Also on their early catalog are a series of flight simulators credited to pilot and professional air traffic controller Mike Male.

  • Pilot (1982), an IFR-only ZX81 civilian flight sim with takeoff, navigation, and landing.
  • Nightflite (1982) and Nightflite II (1983) on the ZX Spectrum, offering minimalist cockpit visuals.
  • Heathrow Air Traffic Control (1983) on the ZX Spectrum.

 

During these years, Hewson also released the aptly-titled flight simulators Dragonfly and Dragonfly II on the short-lived Dragon computer series. I have absolutely no interest in playing any of these games; I just found it interesting that flight sims make up a significant portion of Hewson's early catalog.

 

What does interest me are the first games by Graftgold's founder Steve Turner, the so-called "Seiddab Trilogy," all initially released on the Spectrum by Hewson and featuring pseudo-3D graphics.

 

Game 465: 3D Space Wars 


Ostensibly a clone of Exidy's Star Fire, but wow, look at all those Seiddabs, moving around pseudo-3D space and scaling up and down in realtime! Granted, it's not nearly as smooth as Star Fire, nor is the 3D effect very convincing, but this has to be a record for sheer number of scaling onscreen sprites in a computer game of this kind.

And honestly, I've played much worse than this. Your ship yaws and pitches with a pleasing rotational inertia which gives the combat a touch of depth beyond mindless twitch shooting. Energy management plays an important role here, too - your fuel diminishes with each shot you fire and each hit you take, and a fueling station (a possible Star Raiders influence?) found on each stage provides your only recharge, typically usable only once.

However, it's still a pretty shallow experience. There's no strategic layer and there are no subsystems to manage; your only controls are axial movement, throttle, and gunnery, and I never saw much point to touching the throttle other than using it to reach the fuel station. The Seiddabs only fire when you can see them, and the best way to minimize your own damage is by targeting them in isolation, using quick sweeps across the viewpoint so that each is on screen as briefly as possible before passing over your laser's kill zone; your forward velocity seems irrelevant.

 

3D Space Wars gets difficult rather quickly, and notably, fuel does not recharge between levels, forcing you to fight efficiently even on the "easy" rounds, or ensure failure later on. I managed to reach the fourth wave once, but I wasn't recording when I did. My best run on record reaches the third round with about half a fuel tank, and ends soon after that.

 

GAB rating: Average. It's competent enough, but there are better games than this.
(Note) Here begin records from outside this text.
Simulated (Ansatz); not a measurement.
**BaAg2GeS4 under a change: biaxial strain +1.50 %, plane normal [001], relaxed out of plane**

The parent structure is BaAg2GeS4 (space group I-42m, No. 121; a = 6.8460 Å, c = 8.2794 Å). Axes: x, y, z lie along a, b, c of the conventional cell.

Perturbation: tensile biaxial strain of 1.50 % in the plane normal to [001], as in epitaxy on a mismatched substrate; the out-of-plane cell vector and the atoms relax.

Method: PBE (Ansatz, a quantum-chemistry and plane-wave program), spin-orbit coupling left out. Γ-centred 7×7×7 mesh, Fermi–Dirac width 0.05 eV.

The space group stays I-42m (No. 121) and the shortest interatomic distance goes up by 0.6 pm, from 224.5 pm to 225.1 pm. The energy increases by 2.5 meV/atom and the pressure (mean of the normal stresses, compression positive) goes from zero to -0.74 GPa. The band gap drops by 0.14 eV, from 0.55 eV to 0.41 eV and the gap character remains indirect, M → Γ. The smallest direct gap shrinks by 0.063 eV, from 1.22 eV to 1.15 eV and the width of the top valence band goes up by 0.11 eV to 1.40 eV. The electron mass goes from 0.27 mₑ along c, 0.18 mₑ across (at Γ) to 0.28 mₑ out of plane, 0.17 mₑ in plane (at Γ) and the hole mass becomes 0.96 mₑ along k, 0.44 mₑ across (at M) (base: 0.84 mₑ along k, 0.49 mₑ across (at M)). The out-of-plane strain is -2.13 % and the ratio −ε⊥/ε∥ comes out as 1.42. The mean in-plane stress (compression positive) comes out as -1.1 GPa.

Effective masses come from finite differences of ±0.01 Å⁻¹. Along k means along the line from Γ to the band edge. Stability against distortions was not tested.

Game 466: 3D Seiddab Attack


The Seiddabs have invaded earth, and oh wow is this game ugly. An abstract pattern of dots vaguely suggest a city skyline at night, but your main method of navigating will be the on-screen radar. If you can determine which dot on the map represents your tank. There's certainly some Battlezone influence here, but all you can do is aim your gun and rotate when you reach intersections.

To beat the level, you've got to locate and destroy the Seiddab task force leader, who will spawn after you kill a certain number of underlings, and can be recognized by a trail it leaves on the radar view. Missiles are also finite; run out without taking out the leader with your last shot and you die. Sometimes you just have to eat a few hits rather than waste ammo on lackeys. Between leaders, there's a brief bonus round where you shoot down Seiddabs in the countryside, your line-of-fire unobstructed by buildings and your ammo limitless.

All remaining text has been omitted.